ISLAMABAD: A Supreme Court judge on Monday identified “honesty” as the real issue in the Panama Papers case, more so than the Sharifs’ purchase of four London flats or the time of their purchase.
“The real issue is that all statements made by Prime Minister Nawaz Sharif — in his address to the nation as well as the parliament — contradict each other,” regretted Justice Asif Saeed Khosa, wondering whether the person making the statements was not being honest to the people, the National Assembly and even the apex court.
Justice Khosa heads a five-judge Supreme Court bench that is hearing petitions seeking the disqualification of the prime minister over investments made by his family members in offshore companies.
Instead of the smaller court room, Monday’s hearing was held in a much calmer and spacious Courtroom No. 1, where PTI chief Imran Khan and Secretary General Jahangir Tareen were present along with other party members as usual. In attendance from the government side were Information Minister Mariyum Aurengzeb, Adviser Zafarullah Khan, Talal Chaudhry and Daniyal Aziz.
But Justice Sheikh Azmat Saeed, pointing towards PTI’s Advocate Naeem Bokhari, emphasised the need for caution in deciding a disqualification case under Articles 62 and 63 of the Constitution on the basis of a statement made by the holder of a public office, which later turned out to be false. “If we start disqualifying people under this pretext, no one will be spared, not even your clients,” the judge observed.
But Justice Khosa explained why the bench was giving so much time to the case: the court understands the consequence of its decision — a decision that should be reached while striking a balance between satisfying the requirements of law on one hand and interpreting law in such a way that everybody should not be disqualified.
“This case is the first of its kind that has come up,” Justice Khosa noted, adding that this was the reason why the court did not want to rush into a decision.
“We know the gravity of a declaration by the court and its affect for both the parties, saying that someone was not honest. But we have to lay down parameters, otherwise, except for the Jamaat-i-Islami chief Sirajul Haq, no one will survive,” Justice Khosa observed.
“The ultimate objective of this court is to get to the whole truth,” observed Justice Ijazul Ahsan, adding that it was understandable that the counsel cannot answer every question because the gaps have to be filled by the respondents (the prime minister and his family).
Mr Bokhari, however, argued that people’s money have been laundered and appropriated to purchase the London flats, adding that the prime minister was answerable for the false statements he had made before the National Assembly.

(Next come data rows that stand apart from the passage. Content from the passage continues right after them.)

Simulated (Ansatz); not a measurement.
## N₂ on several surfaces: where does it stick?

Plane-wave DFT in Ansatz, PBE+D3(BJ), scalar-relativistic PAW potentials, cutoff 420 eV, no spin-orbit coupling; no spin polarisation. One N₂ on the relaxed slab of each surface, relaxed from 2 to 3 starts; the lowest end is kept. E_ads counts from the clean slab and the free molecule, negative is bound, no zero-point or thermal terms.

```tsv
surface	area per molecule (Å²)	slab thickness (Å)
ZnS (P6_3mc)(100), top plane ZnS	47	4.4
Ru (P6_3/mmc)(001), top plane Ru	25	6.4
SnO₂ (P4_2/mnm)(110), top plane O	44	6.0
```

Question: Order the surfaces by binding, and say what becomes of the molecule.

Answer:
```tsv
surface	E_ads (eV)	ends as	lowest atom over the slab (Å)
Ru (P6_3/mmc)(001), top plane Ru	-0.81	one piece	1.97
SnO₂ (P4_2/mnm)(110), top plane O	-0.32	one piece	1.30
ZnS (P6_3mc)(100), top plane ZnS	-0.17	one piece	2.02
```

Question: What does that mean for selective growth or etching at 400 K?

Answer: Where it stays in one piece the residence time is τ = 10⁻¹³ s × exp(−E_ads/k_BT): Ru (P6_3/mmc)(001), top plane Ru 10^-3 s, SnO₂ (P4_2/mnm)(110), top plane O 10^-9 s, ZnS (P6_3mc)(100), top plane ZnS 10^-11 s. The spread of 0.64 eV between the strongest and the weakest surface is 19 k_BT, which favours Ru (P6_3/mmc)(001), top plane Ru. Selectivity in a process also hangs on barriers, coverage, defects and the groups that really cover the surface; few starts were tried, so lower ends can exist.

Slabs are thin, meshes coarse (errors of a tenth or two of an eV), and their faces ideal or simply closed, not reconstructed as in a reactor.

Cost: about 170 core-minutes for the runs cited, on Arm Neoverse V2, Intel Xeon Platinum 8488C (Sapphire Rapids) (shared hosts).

The PTI counsel described the Nov 5, 2016, Qatari letter as an attempt on the part of the prime minister to pad up his defence. In his address to the nation on April 5, 2016, he identified the sale of the Jeddah factory as the source of finances for his son’s business. But the prime minister never stated that the money was invested in Qatar. In his speech to parliament, he asserted that the record regarding the sale of Jeddah factory was available, but nothing had been placed on record as of yet.
On Monday, the Supreme Court spent considerable time discussing the statement of incumbent Finance Minister Ishaq Dar, recorded before a magistrate as an approver in the Rs3.4 billion Hudabiya Paper Mills default reference by the National Accountability Bureau (NAB). The statement made under Section 164 of the Criminal Procedure Code (CrPC) was recorded on April 25, 2000.
Later, the Sharif family had challenged the same before the Lahore High Court, where Justice Sardar Shamim quashed the reference on March 11, 2014, explaining that if re-investigation was allowed against the Sharif family, it will provide an opportunity to investigators to pad up loopholes in their case.
At this, Justice Ejaz Afzal Khan observed that the NAB chairman showed connivance by not moving an appeal before the Supreme Court against the high court’s decision. But by ordering the NAB chairman to file a belated appeal, the court cannot arrogate itself to sit in appeal against the high court judgement, the judge said.
Was not it obligatory for some authority or agency to look into the details of the matter and ascertain whether the allegations against the Sharif family were wrong or right, Justice Khosa asked. He said the Supreme Court had held that the finality of the Tauqir Sadiq Ogra corruption case by the Islamabad High Court was not an obstacle for the Supreme Court to take up the matter again under Article 184(3) of the Constitution.
He recalled that the Supreme Court had given a judgement that a statement under Section 164 had to be recorded before a magistrate and can be used as evidence by any forum.
But Justice Khan recalled a Federal Shariat Court judgement, in which it was held that confessions in Hadd cases should be recorded before the competent court and not before a magistrate.
Mr Bokhari argued that he was seeking court directions that the NAB chairman, by not filing the appeal against the high court judgement, had committed dereliction of duty. Therefore, a reference should be moved against him before the Supreme Judicial Council (SJC).
Justice Khosa reminded the counsel that though the reference was quashed, the allegations still survived. Therefore the value and worth of the statement of Ishaq Dar under Section 164 still holds the field, adding that the quashing of the reference does not mean that the accused were acquitted.
At this point, Justice Khan quipped: “Provided we ignore the judgement of the referee judge”.
“I can anticipate that if we call the NAB chairman and inform him that the court was sending a reference [against him] before the SJC, he may himself volunteer to hold a re-investigation,” Justice Khosa observed.
The judge asked then the counsel to file an application before the NAB chairman, and in case it was rejected, he could move an appeal and take his chances.
During the proceedings, Justice Khan wondered how, when the entire family business was run by Mian Sharif, could the prime minister recall the whole money trail.
But Justice Khosa referred to three different stories relating to the Sharifs’ investment in Dubai, Jeddah, Qatar, which then ended up in London and said that if all the money in the three investments belonged to Mian Sharif, the money that travelled to London would ultimately go to the prime minister under the law of inheritance.